Fuzzing Results

Last Updated March 28, 2026

Fuzzing is an automated testing technique that floods the parser with millions of random, malformed, or extreme inputs to identify security vulnerabilities, memory leaks, or crashes (panic).

For Omni-MDX, we used cargo-fuzz (based on libFuzzer) to validate the robustness of the Rust engine.

Fuzzing Targets

We have set up two separate test harnesses to cover the entire attack surface.

1. Parsing Logic

Target the JSX and MDX parser state machine using only valid UTF-8 sequences.
Target: fuzz_parse.rs

Objective: Detect infinite recursion, out-of-bounds index errors, and logical errors in component nesting.
Contract: The parser must return a graceful Err, but must never panic.

2. Data Integrity

Injects raw byte sequences, including invalid or truncated UTF-8 characters.
Target: fuzz_utf8.rs

Objective: Verify that the FFI layer and the engine do not crash when they encounter corrupted characters (Mojibake).

Test Results

The tests were run on an Apple Silicon (M1) architecture to achieve maximum code coverage.

Metric	`fuzz_parse`	`fuzz_utf8`
Iterations	+ 1.9 million	+ 430,000
Unique paths	36,111	21,205
Checkpoints	6,864	5,471
Crashes detected	0	0

Fixes & Improvements

Thanks to this fuzzing campaign, we were able to identify and fix critical vulnerabilities before they reached production:

1. Fix: Out-of-Bounds Index (JSX)

The fuzzer discovered a borderline case where a JSX tag ending abruptly with an equal sign (e.g., <A A=) caused a crash.

Solution: Added a bounds check (i >= len) before reading the attribute value.

2. Detection of “Markdown Bomb”

The fuzz_utf8 test revealed that a specific sequence of extremely nested lists and dashes could overload the processor (Denial of Service).

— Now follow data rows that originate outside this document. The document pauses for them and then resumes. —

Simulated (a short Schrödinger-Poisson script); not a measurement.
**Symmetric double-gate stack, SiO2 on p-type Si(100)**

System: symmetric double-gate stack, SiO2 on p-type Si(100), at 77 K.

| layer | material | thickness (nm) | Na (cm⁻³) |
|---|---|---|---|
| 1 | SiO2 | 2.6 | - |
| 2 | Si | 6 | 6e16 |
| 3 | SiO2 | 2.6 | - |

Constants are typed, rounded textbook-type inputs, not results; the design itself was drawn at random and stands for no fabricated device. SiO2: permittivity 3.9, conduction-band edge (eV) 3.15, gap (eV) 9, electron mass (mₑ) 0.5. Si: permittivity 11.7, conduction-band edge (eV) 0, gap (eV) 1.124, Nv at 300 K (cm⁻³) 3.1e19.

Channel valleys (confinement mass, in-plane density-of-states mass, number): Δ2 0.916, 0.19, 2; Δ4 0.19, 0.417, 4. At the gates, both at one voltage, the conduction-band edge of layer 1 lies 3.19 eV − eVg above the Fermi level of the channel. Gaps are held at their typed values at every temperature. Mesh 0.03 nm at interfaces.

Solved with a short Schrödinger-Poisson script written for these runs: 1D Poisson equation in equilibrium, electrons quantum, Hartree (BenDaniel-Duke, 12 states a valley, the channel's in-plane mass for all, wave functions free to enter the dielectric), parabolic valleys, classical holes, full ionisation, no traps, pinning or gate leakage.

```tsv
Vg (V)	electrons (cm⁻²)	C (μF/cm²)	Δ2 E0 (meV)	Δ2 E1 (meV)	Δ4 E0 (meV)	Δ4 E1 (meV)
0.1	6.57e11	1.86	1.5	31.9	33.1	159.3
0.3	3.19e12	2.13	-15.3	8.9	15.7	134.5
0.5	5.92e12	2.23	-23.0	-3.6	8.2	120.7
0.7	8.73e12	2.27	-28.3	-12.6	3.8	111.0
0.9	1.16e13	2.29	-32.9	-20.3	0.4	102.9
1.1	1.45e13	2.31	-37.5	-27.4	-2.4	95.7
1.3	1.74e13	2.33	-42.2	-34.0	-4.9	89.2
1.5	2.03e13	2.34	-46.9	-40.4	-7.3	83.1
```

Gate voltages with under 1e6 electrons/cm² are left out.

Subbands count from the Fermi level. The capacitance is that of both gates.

Solution: Implementation of a security preprocessor (Shield) that rejects documents with a list nesting depth greater than 64 levels.

3. Unicode Support

Validation of robustness against truncated multibyte characters (emojis, kanji), ensuring that the parser never attempts to split a character in the middle of its bytes.

ℹ️ Information

Performance Note: Despite these additional security checks, the engine maintains its parsing speed thanks to the extensive use of Cow<'a, str> and zero-copy.